Last year was a turgid year for Germany. Not only did Germany’s federal government collapse in the wake of ongoing…

Germany’s politicians have a short list of New Year’s resolutions: to make considerable improvement across the board. As the new year gets underway, the country is staring down the barrel of a federal election next month. Whoever comes to power must combat economic stagnation, get immigration under control, find a way to effectively collaborate with Donald Trump’s administration on trade and the war in Ukraine, and win back the reins of power within the European Union.

Last year was a turgid year for Germany. Not only did Germany’s federal government collapse in the wake of ongoing internal disputes between the three ruling parties, but the economy continued to stagnate with no hope of growth any time soon.

Just three weeks ago, chancellor Olaf Scholz deliberately lost a vote of confidence in the Bundestag to set up snap elections in February, roughly seven months before the regular federal elections were expected to take place. There was no singular reason why his government coalition in Berlin collapsed: Christian Lindner’s Free Democrat Party (FDP) had been locked in a series of never-ending spats with Scholz’s Social Democrats (SPD) and Green party and eventually initiated the breakup. But general dissension had hindered the coalition from achieving anything of significance for many months before that.

One major point of contention was how to resuscitate Germany’s economy, which has been struggling thanks to rising energy costs and a waning automotive sector, among other factors. The war in Ukraine ended the era of cheap gas being imported into Germany which had fuelled large parts of the economy. Many industries have struggled to adjust to rising costs over the past couple of years, although it would have been worse if Nord Stream II had come into operation in 2022, as the country would have been starting from an even higher place of dependency on Russian gas. The greatest divide among the major parties in Berlin is on how to fix things: one side, led by Scholz’s SPD, wants an increase in public spending, potentially violating the until-now sacred balanced budget amendment deliberately, while Berlin’s fiscal hawks — the FDP among them — believe that a trimming down of the state would revitalize the country.

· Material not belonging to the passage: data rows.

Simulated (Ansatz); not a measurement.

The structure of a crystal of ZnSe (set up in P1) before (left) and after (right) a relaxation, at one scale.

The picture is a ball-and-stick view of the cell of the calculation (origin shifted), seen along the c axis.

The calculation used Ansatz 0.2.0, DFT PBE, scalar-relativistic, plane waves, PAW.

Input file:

Friedrich Merz, whose Christian Democratic Union is currently leading the polls and is therefore most likely to succeed Scholz as chancellor, leans towards preferring moderate public spending. However, a federal government led by him and his fellow conservative party members is very unlikely to significantly depart from the previous government’s economic course.

Merz certainly could introduce new forms of tax relief for individuals and businesses to help the domestic economy, but radical change is not on the horizon. As such, it is rather unlikely that he will retain the public support he currently has once he has sat in office for a year or so.

Whatever the criticisms of Angela Merkel’s final years as chancellor, Germany was blessed with political stability for over a decade during her tenure and escaped the fate of many European neighbors who have seen changes of government after almost every election cycle. While the financial crisis in 2008 handicapped Germany in the same way as other major European countries, Merkel’s time in power coincided with a period of economic growth. 

Over his three years in charge, Merkel’s successor Scholz has damaged that growth. Now, Germany’s prospects seem dreary — at least for the next few years. GDP is expected to expand by a mere 0.3 percent in 2025, according to Goldman Sachs. The German Central Bank projects an even smaller increase of 0.2 percent. While increased public borrowing, as the SPD and Greens had hoped to implement, could in theory encourage private consumption and help the domestic economy in the short term, the bleak general outlook will nevertheless mean few people are ready to spend more than in previous years. 

In reality, the only way to fix Germany’s stuttering economy is to once again boost industry exports, supported by fiscal certainty from the political class — especially the federal government. Whether that involves increasing the debt-to-GDP ratio, which has been among the lowest among major economies, is up for debate. A step in the right direction would be to try and head off the threat posed by Donald Trump’s incoming administration of heavy tariffs on imported EU goods and attempt to come to an agreement with the new US president on import exceptions for Germany. But, whoever they are, the next government must make decisions about public borrowing and then stick to them.

Consistency and determination are also necessary in the government’s dealings with migration and internal security. The recent terror attack on a Christmas market in the city of Magdeburg, which killed five and injured a further 235 at least, will add yet more fuel to the discussions over whether Germany needs to be tougher on immigration and monitoring radicalized immigrants. The perpetrator was a Saudi doctor who immigrated to Germany in 2006 and was a recognized political asylum seeker. The fact he is possibly mentally ill, had been an opponent of Islam since the 1990s and even supported the cause of the far-right Alternative für Deutschland Party makes the public discourse about the attack on December 20 particularly muddled.

The AfD’s success in state elections in the east of the country last year spooked Berlin’s centrist parties. They have finally bought into the idea of toughening up on immigration and, for instance, offering incentives to Syrian refugees to leave following last month’s the regime change in the country. But the AfD is now polling nationally at second place with around 19 percent of the vote and has a realistic chance of coming out ahead of the Social Democrats in February. While there is no chance for the far-right party to become a member of the new coalition in Berlin, it will continue to influence the political landscape, especially when it comes to immigration. If Germany’s centrist parties want any hope of fending off the AfD’s continued success, they will have to ensure they follow through with any election pledges they make on these topics.

This year will be a pivotal one for the ruling class in Berlin. While New Year’s resolutions usually end up being temporary in nature, if Merz and the Christian Democrats — or whoever else might take over the government — are not able to show significant changes to the public, Germany could enter a period of political instability it has not experienced for decades. Let’s hope, then, that Berlin’s politicians start the year as they mean to go on.